As many electric-car buyers know, when you decide to plunge into the electric-car world, you expect a specific amount of money to come back to you.
For the last few years, EV rebates and tax credits have played an important role in the increase of electric-car purchases. These incentives have encouraged many to go the electric route, and leave gas in the past.
These subsidies have caused no little disagreement in the state of California, but not in a way you might think. For a while now, there has been discussion on whether or not wealthy buyers should recieve the same EV rebates as those in the lower income bracket. Well, as of July 1st, California has added limits to these rebates, all depending on income, applying to both electric-cars and plug-in hybrids.
The California Clean Vehicle Rebate Program has been handing out an equal amount of money in rebates to everyone. They have been giving $2,500 for electric-cars and $1,500 for plug-in hybrids. Now, though, those with income under 300% of the Federal Poverty Limit are able to get up to $4,000 for an electric, $3,000 for a plug-in hybrid, and $6,500 for hydrogen fuel-cell cars.
In view of this, those with income of $250,000 or greater are not able to receive EV rebates, though they’ll still qualify for the $5,000 rebate for hydrogen fuel-cell cars, as the new cap does not apply to these models. These changes will mostly affect the sales of Tesla Motors cars, since the rich tend to have a predilection for them.

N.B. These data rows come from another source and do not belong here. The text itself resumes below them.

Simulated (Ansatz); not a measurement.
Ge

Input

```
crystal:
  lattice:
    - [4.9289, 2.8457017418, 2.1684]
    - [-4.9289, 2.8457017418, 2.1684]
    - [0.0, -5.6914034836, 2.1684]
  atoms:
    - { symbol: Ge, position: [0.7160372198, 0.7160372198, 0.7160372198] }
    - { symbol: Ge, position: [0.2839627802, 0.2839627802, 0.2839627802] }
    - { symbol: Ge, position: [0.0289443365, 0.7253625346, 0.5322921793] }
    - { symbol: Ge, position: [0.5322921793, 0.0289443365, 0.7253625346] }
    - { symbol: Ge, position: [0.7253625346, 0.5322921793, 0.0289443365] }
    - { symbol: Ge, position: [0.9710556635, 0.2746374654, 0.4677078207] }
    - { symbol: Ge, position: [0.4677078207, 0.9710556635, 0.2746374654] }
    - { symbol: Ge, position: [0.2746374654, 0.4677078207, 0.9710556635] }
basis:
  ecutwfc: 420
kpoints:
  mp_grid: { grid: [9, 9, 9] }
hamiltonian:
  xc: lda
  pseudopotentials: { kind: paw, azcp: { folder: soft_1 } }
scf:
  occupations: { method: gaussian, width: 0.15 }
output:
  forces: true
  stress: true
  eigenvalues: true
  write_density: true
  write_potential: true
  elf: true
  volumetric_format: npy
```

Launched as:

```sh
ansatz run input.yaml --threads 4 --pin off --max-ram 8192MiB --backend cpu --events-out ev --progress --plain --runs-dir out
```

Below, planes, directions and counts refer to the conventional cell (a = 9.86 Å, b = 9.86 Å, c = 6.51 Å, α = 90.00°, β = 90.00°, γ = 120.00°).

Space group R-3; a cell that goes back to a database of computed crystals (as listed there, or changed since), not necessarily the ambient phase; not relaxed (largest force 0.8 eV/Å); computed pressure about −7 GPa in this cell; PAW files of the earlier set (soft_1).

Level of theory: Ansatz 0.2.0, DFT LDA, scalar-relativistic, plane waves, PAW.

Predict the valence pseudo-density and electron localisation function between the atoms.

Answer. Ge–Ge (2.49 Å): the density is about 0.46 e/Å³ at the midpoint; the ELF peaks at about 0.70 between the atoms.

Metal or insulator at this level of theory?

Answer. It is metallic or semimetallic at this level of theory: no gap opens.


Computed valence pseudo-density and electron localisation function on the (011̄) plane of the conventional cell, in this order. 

As this 2015-2016 fiscal year begins, the Clean Vehicle Rebate Program funding has increased from $121 million to $163 million. Since 2010, this program has disbursed at least $217 Million rebates. Up until now, it seems that those receiving the rebates have been in the wealthier class of Californians. With this change, the desired outcome will be getting these rebates to those who need them most, as well as reducing emissions the most.